About two months ago, I made an impromptu purchase: a plane ticket to Boston. While visiting had been on my mind since the day I left, I had planned on waiting until at least the spring to return. I figured that would give me time to save money and hopefully guarantee better weather. A quick glance at the Southwest Airlines website on a Tuesday morning changed all that, and twelve hours later, I had a plane ticket waiting in my email inbox for a trip three weeks later. What can I say? I can’t pass up a good bargain.
In the few weeks leading up to my return to Boston, my mind was constantly preoccupied with how it would feel be in Boston again after six months of being away. My heart was so nervous and excited to be back that I hardly knew how to feel.
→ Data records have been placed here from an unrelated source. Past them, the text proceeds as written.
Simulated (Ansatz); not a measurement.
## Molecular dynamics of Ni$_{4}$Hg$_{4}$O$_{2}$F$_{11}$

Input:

The last time I’d seen Boston was a perfect summer day almost exactly six months prior. The sky was unspeakably blue with puffy white clouds. The bright August sun shone down on me and the crowds at the Boston Common created a familiar backdrop. I was drenched in sweat, tears, and emotions, as I hugged my community members goodbye and walked from our house to the T one final time. This day still feels both like yesterday and a lifetime ago.
One thought kept coming back up in my mind as I pondered all of this: leaving Boston once was hard enough. How will I do it again? It’s was tempting to think that maybe it’s easier to stay away sometimes: to not go back, to not continue to forge bonds and relationships, to not continue to find reasons to be in love with Boston.
But obviously, I went back to Boston. And how did it feel?
It was unspeakably wonderful be reunited with so many people and places and memories that I hold dear. Because of that, there were moments twinged with regret where I questioned the decision I made last summer to leave and go back to Missouri–that split second when I just knew what I needed to do.
However, perhaps most striking is what I didn’t feel. After my initial arrival (and the correlating extreme excitement), I didn’t feel much of anything but a sense of normalcy, of comfort. Boston felt like second nature, like I’d woken up and six months had slipped by overnight.Being back was walking to Casserly House in the mornings, breakfast from Dunkin’ Donuts, lunch with S. Nancy and Jim, continued conversations and relationships with ESOL & After School students, falling asleep to the sound of the commuter rail rattling the windows, reversed Casa Taj water faucets, wandering around the city, picking up with Maggie, Abby, and Kateleigh exactly where we left off, continuing to watch every movie ever set in Boston, and going to mass at St. Cecelia’s and making a stop into the Starbucks across the street after. It was all of the routines and memories and people I spent a year cherishing.
Maggie and Abby drove me to the airport to fly back to St. Louis, and we took a rather meandering route by the Boston Common, across the Charles River into Charlestown, over the bridge back into the city so we could see our favorite view, and then to the airport. Every speck of that city is sprinkled with memories for me, in the best possible way.
And now? Now, the last time I saw Boston was a snowy February day. The wind stung my face, and snowflakes got caught in my hair. I still left with hugs and a few stray tears, but with a new sense of who I am, what I love, and gratitude for the city that helped shape me.
See you again soon, Beantown. Love always.